The Situation
The company operated a marketplace connecting organizations with domain experts for consulting engagements. Think of it as Gerson Lehrman or AlphaSights, but with a focus on specialized knowledge areas including federal government expertise.
Two-sided marketplaces have a chicken-and-egg problem. Buyers won't come if there aren't enough experts. Experts won't sign up if there aren't enough paying engagements. You have to build both sides simultaneously—and the acquisition cost for both can kill you before you reach critical mass.
When I joined, the government vertical was a hypothesis. The existing motion was:
- Demand: Generic B2B marketing to "enterprise" with occasional government contractor wins
- Supply: Expert recruitment through LinkedIn outreach and referrals
CAC was high on both sides. Close rates were low. The thesis was promising but the execution was generic.
My job was to build a repeatable acquisition engine for both sides of the marketplace, specifically targeting the government sector.
The Insight
Government contracting is a public business. Unlike commercial B2B where everything happens behind closed doors, federal procurement generates massive amounts of public data:
Demand signals are visible:
- Every federal contract over $25K is publicly reported
- RFP postings reveal what agencies are buying
- Congressional budgets show where money is flowing
- Award announcements reveal who's winning
Supply signals are also visible:
- Former government officials are proud of their service—LinkedIn profiles detail their agency tenure
- Major programs they managed are often documented in public records
- GAO reports, congressional testimony, and press releases name specific officials
The insight: We could build targeting criteria from public data that commercial intelligence tools couldn't match.
The second insight was about timing. Government contractors need experts at specific moments: proposal phase, post-award staffing, recompete preparation. Catching contractors at the right moment was as important as reaching them at all.
The System
Layer 1: Demand-Side Intelligence (Government Contractors)
Data Sources and Signal Extraction
SAM.gov (System for Award Management) - Company registration, past contract history, certifications, NAICS codes.
USAspending.gov - Where money is flowing, incumbent contractors, contract vehicles, upcoming recompetes.
FPDS (Federal Procurement Data System) - All contract actions, set-aside designations, prime/sub relationships.

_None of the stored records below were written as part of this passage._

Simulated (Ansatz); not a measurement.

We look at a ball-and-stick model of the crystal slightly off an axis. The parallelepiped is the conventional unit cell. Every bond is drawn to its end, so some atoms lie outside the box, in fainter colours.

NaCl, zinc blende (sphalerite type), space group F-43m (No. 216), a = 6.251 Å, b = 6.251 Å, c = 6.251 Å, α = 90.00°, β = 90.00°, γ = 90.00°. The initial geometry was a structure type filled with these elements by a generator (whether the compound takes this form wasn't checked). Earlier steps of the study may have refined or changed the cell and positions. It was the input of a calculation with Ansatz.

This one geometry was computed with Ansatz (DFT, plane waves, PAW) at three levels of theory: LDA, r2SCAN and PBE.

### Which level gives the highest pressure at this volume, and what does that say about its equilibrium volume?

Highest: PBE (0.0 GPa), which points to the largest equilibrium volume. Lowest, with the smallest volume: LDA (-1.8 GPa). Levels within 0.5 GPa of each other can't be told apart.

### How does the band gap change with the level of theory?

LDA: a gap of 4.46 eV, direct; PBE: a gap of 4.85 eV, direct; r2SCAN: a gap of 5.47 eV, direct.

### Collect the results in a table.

Building the Target Account List
CONTRACTOR SCORE = f( Activity Score (recent wins, active proposals) + Growth Score (contract value trajectory) + Fit Score (target agency alignment, domain match) + Intent Score (hiring patterns, teaming announcements) + Accessibility Score (company size, likely to buy services) )
Outreach Triggers
| Trigger Event | Signal Source | Outreach Message |
|---|---|---|
| New RFP in their domain | SAM.gov posting | "Building your team for [opportunity]?" |
| Contract award win | FPDS/USAspending | "Congrats on [contract]—need experts to staff?" |
| Lost bid | Award to competitor | "Strengthen your next proposal with [expertise]" |
| Recompete approaching | Contract end date | "Defending [contract]? We can help." |
Layer 2: Supply-Side Intelligence (Former Federal Executives)
LinkedIn Sales Navigator Sourcing
SEARCH CRITERIA:
Past employer contains:
- "Department of Defense" OR "DOD"
- "Department of Energy" OR "DOE"
- "USAID" OR "Agency for International Development"
AND Title (past or present) contains:
- "Program Manager" OR "Director" OR "Chief"
- "Contracting Officer" OR "COR"
- "Senior Advisor" OR "Deputy"
AND Current status:
- Not currently employed by federal government
- OR "Consultant" OR "Advisor" (indicates availability)
Experience Verification
LinkedIn profiles told part of the story. We cross-referenced with FPDS/USAspending (contracting officer records), GAO reports (program managers named), congressional testimony archives, and professional associations (NCMA, AFCEA).
Layer 3: Two-Sided Matching
The matching logic connected contractor needs with expert supply:
CONTRACTOR NEED EXPERT MATCH ─────────────────────────────── ──────────────────────────── DOD cyber contract proposal → Ex-DOD cyber program manager Agency: DOD Agency: DOD Domain: Cybersecurity Domain: Cybersecurity Need: Proposal support Capability: Acquisition knowledge Timeline: 60 days Availability: Immediate
Value Proposition by Side
To Contractors: Access to experts who understand the agency from inside. Faster proposal development. Better win rates. Flexible engagement.
To Experts: Monetize institutional knowledge without full-time commitment. Stay engaged in the field post-government. Flexible work.
The Takeaway
Two-sided marketplaces are hard because you have to build two acquisition engines simultaneously. The government sector offered a unique advantage: visibility.